NWSA Women of Color Caucus Frontiers Student Essay Award
Wei Si Nic Yiu, Loyola Marymount University
Work Smart, Not Hard: Chinese Women Massage Workers’ Lessons of Quietly Messing with Work
"In a world that so often seeks to erase the labor, the voices, and contributions of working-class migrant women of color, this recognition is a profound affirmation of my research collaborators and their tactics of quiet resistance.
My work, which delves into the gendered and racialized labor of massage through the lens of Asian massage workers, is a testament to the brilliant community of migrant Chinese women that guided me. Migrant Chinese women who worked in the massage industry are uniquely situated at the center of multiple overlapping transnational struggles — the carceral immigration regime, state violence, racial capitalism, sexism, and economic instability. Thus, their knowledge is sharpened by their lived experiences of navigating multiple structures that seek to criminalize them. This essay is a small offering of an archive of migrant workers’ unruly oppositional tactics.
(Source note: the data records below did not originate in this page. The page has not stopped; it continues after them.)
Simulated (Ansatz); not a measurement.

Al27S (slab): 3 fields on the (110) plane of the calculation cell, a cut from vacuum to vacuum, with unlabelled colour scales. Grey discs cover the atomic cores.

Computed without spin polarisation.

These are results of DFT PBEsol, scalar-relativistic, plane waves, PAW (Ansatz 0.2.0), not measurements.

As of now, the migrant Chinese women I write with are experiencing the carceral nature of the U.S. immigration regime, and their tactics are a crucial intervention to the systems that seek to erase, undermine, and criminalize them and their labor. The migrant Chinese women in this essay taught me that resistance is not always public; sometimes, it is strategically quiet, allowing one to withdraw from systems that were never built for you subversively. It is in this spirit that my next project, entitled “Traveling Up North: Deservingness, Self-Deportation, and Chinese Women’s Resistance,” follows these migrant Chinese women, tracing their self-deportation practices as constrained and coerced decisions produced under extraordinary circumstances to reclaim their autonomy and futures.
This award fuels my commitment to continue writing about women of color workers, particularly those who are working-class and migrant, to document their brilliance and honor their world-making vision. Thank you for seeing this work, for valuing it, and for helping to amplify its message. The struggle continues, but so does our community."